Section B: Costing Flashcards
What is a cost centre/unit/object?
Cost centre: A collecting place for costs before they are further analysed.
Cost unit: A unit of product or service to which costs can be related.
Cost object: Anything a user of accounting information wants to know the cost of.
What is economic cost vs value?
Cost: What could have been accomplished with the resources used in the course of action not chosen.
Value: The most someone is willing to give up in £ to obtain a product or service.
How are costs classified?
Nature: Material, Labour Expenses
Function: Production costs, Admin Costs, Selling costs
Behaviour: Fixed, Variable costs.
Responsibility: Who is responsible for the cost.

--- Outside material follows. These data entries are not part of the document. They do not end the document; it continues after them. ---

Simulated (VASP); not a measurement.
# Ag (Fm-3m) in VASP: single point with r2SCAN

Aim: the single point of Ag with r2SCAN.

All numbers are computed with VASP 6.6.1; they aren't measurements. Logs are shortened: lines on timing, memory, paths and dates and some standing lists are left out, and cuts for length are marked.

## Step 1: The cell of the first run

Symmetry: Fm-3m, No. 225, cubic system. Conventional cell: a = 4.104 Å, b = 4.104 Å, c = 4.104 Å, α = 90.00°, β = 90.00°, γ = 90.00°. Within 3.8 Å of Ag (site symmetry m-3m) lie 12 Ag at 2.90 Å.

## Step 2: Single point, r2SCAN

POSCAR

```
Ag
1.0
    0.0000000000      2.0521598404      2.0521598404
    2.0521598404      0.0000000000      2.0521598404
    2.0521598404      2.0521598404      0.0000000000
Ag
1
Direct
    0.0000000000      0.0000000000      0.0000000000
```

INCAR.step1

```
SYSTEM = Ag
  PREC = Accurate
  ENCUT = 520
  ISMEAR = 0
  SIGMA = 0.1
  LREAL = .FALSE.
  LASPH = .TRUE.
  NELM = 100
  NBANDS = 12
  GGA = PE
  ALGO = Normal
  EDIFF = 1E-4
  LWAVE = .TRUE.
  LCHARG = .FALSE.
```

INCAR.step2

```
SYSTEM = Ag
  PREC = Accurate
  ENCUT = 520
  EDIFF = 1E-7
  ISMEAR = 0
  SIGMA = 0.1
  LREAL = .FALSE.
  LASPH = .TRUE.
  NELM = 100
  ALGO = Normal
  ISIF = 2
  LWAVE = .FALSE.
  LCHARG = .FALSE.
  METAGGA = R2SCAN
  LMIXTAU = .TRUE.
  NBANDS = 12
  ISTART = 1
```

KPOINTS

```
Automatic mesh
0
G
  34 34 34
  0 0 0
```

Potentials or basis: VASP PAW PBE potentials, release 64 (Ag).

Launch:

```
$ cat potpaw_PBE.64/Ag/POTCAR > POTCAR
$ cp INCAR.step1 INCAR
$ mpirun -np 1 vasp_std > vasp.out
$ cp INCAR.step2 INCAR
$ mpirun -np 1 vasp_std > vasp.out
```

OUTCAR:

What are direct vs indirect costs?
Direct Cost: A cost that can be traced in full to the product, service or department that is being costed. (Prime Cost)
Indirect Cost: A cost that cannot be traced directly to the product, service or department. (Overhead)
What are the types of relevant cost?
Avoidable cost: A cost that would not be incurred if the activity did not exist.
Differential cost: Relevant difference in the cost of alternatives.
Controllable cost: Item of expenditure which can be directly influences by a given manager
Opportunity cost: The benefit which would have been earned but which has been given up, by choosing one option instead of another.
Relevant Cost of labour: The direct labour cost plus the contribution lost by diverting labour to make another product.
What are the types of non-relevant cost?
Sunk Cost: A past historical cost which is not directly relevant in decision making.
Fixed Cost: Assume fixed costs are irrelevant and variable costs are relevant.
What is the basic principle of cost behaviour?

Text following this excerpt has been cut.